Episode 167: Emotion

114128308It’s a primary theme. ‘Lobo’ talked about it as well as any of our troubadours. So did, and does, Burton Cummings.

Cummings teaches so much, partly because he doesn’t filter his emotions. His songs sometimes have odd emotional interjections within them, words and phrases that sound dis-junctive. A classic example is his 1976 single “Stand Tall”. The song is pure emotion, no editing. You could almost say that “Stand Tall” sounds un-cool. But that’s because the singer/writer is not filtering what he is feeling.

Religion at its best takes the filters off, too; and embodies healing for uncooperative turbulence within. It’s one of the reasons Christians do well to tilt towards the charismatic. But then, once the healing has begun, stipulations start to fly; and we stop up the pump again.

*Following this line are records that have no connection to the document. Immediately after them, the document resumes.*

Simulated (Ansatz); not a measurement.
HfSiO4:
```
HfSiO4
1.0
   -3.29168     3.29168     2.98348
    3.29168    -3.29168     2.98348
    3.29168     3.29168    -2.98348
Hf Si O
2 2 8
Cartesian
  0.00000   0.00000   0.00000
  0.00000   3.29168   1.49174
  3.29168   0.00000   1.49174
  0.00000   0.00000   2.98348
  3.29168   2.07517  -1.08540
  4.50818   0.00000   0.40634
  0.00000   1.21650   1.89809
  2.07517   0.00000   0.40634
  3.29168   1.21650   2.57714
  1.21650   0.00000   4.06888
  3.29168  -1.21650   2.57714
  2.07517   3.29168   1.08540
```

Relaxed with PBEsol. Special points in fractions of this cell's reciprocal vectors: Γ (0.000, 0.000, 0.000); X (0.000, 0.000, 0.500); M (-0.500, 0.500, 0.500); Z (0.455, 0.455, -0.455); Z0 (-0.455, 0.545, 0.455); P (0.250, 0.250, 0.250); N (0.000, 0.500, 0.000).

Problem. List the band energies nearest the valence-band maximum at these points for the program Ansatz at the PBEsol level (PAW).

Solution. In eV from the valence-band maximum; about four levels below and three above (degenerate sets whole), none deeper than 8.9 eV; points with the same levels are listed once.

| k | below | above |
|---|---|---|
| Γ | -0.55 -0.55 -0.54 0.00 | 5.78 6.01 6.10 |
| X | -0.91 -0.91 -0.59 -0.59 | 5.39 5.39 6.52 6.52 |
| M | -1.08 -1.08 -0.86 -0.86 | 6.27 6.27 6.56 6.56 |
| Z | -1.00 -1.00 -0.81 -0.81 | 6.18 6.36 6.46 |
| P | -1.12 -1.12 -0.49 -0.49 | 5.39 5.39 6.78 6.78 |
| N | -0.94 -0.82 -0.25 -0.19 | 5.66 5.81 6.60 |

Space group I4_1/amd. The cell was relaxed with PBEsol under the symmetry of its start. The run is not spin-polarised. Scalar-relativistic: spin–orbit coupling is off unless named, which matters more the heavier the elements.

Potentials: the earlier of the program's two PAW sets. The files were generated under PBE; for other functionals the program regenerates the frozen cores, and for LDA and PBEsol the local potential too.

Well now, you just “stand tall, and for God’s sake don’t do something foolish.” Listen to Burton and feel to heal.

Episode 168: Generation Zahl

This is about a fabulous new made-for-television movie from Germany, entitled Generation War. Generation War breaks new ground. I’m not talking about its subject matter, which is young German adolescents who fought on the Russian front, and their girlfriends. No.

What I want to talk about is the writer of the show, Stefan Kolditz, and his heuristic breakthrough in understanding. It is what he calls “non-ideological access”. Kolditz is trying to understand his father’s generation, and how they felt about the war, that hell into which they were hurled just out of high school. He is trying not to judge them, from an intrinsically self-righteous position of today; but rather, to understand them. And yet he wants to hold nothing back in terms of that hell’s reality. It is an ambitious (and courageous) project.

It sure got to me! And it got me thinking about a relatively suppressed era in my own life. “I’ll Take You There” (The Staple Singers). Sort of jimmied me open. Maybe it’ll have a parallel effect on you. It’s not remotely baleful.